July is the time everyone seems to be setting goals. Summer book lists. Mid-year work assessments. Thoughts about the upcoming school year. How and when do we set goals, and are there times when we should avoid them?
We are kicking off our new fiscal year and spending a big part of Wednesday's board meeting on the goals for our club for the next two years. This involves allocating our Giving Budget to various causes and projects, which is very clear and measurable. It also involves more broad goals, such as our thoughts on advertising, on membership recruitment, and on our relationship with our district and with Rotary International.

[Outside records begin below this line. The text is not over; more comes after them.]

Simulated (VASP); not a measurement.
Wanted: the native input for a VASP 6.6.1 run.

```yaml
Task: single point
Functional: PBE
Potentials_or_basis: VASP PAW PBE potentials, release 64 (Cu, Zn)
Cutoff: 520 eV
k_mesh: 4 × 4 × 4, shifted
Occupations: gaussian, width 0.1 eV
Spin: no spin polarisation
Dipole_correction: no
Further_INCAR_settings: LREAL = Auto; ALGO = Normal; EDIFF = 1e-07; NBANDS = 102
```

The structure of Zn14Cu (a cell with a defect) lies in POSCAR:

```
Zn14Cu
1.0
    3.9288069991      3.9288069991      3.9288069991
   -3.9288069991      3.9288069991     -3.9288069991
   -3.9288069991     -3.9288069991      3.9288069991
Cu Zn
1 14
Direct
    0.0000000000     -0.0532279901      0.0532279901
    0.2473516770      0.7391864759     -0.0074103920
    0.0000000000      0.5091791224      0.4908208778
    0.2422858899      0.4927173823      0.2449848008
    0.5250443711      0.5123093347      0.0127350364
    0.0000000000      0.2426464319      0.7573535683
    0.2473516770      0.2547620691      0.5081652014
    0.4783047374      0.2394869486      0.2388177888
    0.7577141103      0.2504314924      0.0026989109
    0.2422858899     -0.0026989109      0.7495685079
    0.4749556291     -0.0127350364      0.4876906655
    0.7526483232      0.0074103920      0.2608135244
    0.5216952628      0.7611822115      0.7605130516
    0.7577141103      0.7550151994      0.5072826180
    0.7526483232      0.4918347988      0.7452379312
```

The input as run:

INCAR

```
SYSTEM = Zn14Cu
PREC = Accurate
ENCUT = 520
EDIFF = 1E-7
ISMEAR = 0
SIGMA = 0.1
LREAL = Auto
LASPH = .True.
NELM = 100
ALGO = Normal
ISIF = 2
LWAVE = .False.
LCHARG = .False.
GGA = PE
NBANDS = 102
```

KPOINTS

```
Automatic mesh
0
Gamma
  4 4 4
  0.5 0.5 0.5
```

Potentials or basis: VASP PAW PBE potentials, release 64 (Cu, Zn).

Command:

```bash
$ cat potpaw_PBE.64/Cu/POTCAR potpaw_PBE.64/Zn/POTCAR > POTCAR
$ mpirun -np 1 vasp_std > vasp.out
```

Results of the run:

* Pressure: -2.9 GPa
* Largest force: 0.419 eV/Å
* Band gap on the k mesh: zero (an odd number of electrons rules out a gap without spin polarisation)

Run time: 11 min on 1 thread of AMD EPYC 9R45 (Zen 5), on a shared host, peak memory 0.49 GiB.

Clear, concise, statistical, measurable goals certainly serve a purpose. But sometimes fuzzy goals are equally, and I would argue, more important. I set a goal seven months ago to complete the Lake Placid Ironman race, coming up on July 23. It wasn't to win, or get a personal best time, but just to finish. To get there, though, I consciously decided NOT set set any milestone or training goals. I knew that my schedule would not allow me to stick to any plan I could set, and missing the goals would be more detrimental than helpful. What I did do was commit to swimming, biking or running every opportunity I got. I don't have any fancy measuring devices. I don't wear a watch. Rarely did I know how far I went or how long I was out on a ride or run. When I was done with that day's workouts, though, I knew I had done everything I could do with the time I had that day.
Long-range, measurable goals are incredibly valuable. But sometimes the goal of accomplishing everything you can from the moment you wake up until the moment you go to sleep is equally invaluable. One is more measurable than the other, but both are provide structure and focus. I'm sure they will help us progress over the next two years.